THE end of the Bute House Agreement with the Scottish Greens means the SNP will now preside over a minority government.

But what does this mean and how could it impact Humza Yousaf's leadership?

A minority government

A minority government is formed by a party which does not have the support of more than half of the total seats in the Scottish Parliament.

The 2021 Holyrood election saw the SNP emerge with 64 seats – just one short of a majority.

The Bute House Agreement with the eight MSPs from the Scottish Greens (excluding Alison Johnstone who sits as Presiding Officer) allowed the SNP to have some assurance about the kinds of policies it was going to be able to pass during this parliament.

READ MORE: Scottish Greens react to being ditched from government

However, former SNP MSP Ash Regan’s defection to Alba last year means the SNP now has 63 seats.

While the Bute House Agreement assured the SNP of their ability to pass legislation in agreed upon policy areas such as climate change, rent controls and most importantly on the annual budget, as a minority government the SNP will have to rely upon making deals with other parties on a case-by-case basis.

Will other parties co-operate with the SNP?

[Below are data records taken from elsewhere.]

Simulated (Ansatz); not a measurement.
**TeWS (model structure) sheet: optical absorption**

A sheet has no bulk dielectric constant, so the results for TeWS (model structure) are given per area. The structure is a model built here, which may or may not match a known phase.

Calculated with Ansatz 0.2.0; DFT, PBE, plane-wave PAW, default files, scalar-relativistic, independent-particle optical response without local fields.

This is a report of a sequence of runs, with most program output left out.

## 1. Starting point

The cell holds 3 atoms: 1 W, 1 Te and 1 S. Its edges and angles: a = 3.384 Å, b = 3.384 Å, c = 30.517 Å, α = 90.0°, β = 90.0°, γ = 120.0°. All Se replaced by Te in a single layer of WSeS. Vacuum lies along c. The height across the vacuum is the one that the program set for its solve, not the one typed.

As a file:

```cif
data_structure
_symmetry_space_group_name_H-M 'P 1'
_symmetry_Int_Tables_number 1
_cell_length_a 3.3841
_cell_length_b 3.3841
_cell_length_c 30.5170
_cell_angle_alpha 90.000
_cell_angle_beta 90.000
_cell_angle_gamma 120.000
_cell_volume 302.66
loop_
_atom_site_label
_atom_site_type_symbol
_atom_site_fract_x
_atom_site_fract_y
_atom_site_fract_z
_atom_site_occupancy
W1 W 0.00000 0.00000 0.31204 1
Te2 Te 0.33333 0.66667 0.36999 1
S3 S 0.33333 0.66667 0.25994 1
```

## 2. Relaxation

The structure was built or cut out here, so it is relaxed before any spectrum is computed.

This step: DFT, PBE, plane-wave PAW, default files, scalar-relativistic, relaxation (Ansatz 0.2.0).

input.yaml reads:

Speaking to journalists at Bute House after the power sharing deal with the Scottish Greens was scrapped, Humza Yousaf said he looked forward to “co-operating with all parties” in Holyrood.

However, the prospect of other parties welcoming co-operation with the SNP will be greeted with some amount scepticism given the tenor of debate in the Scottish Parliament.

Still, it’s not the first time the SNP have presided over a minority government.

The 2007 Holyrood election saw the SNP, then led by Alex Salmond (below), emerge with the most seats at 47, which fell far short of a majority.

The National: Alex Salmond

A proposal to form a coalition the Scottish Liberal Democrats was rebuffed by the LibDems, leaving the SNP with no choice but to form a minority government.

This relied upon the Scottish Greens agreeing to vote in the SNP as a minority government in return for a climate change bill and nominating a Green MSP to chair a Holyrood committee.

The Greens had just two MSPs at the time.

But with co-leader Lorna Slater describing Yousaf’s decision to scrap the Bute House Agreement as “an act of political cowardice”, co-operation from the Greens cannot be relied upon as it often has been by the SNP in recent years.

Will there be an early Holyrood election?

It also calls into question the Government’s ability to pass a budget, which has repeatedly relied upon the support of the Scottish Greens.

The Scottish Government aims to have a budget bill passed before February each year.

However, without support from another party this will be impossible.

READ MORE: Humza Yousaf speaks at Bute House after ending SNP Green coalition deal

Deals will have to be made or Humza Yousaf’s ability to preside over a functioning government will be called into question.

The next Holyrood election isn’t due to take place until 2026.

But without the votes to push through a budget, Scotland could very well face the prospect of a Scottish Parliament election as early as next year.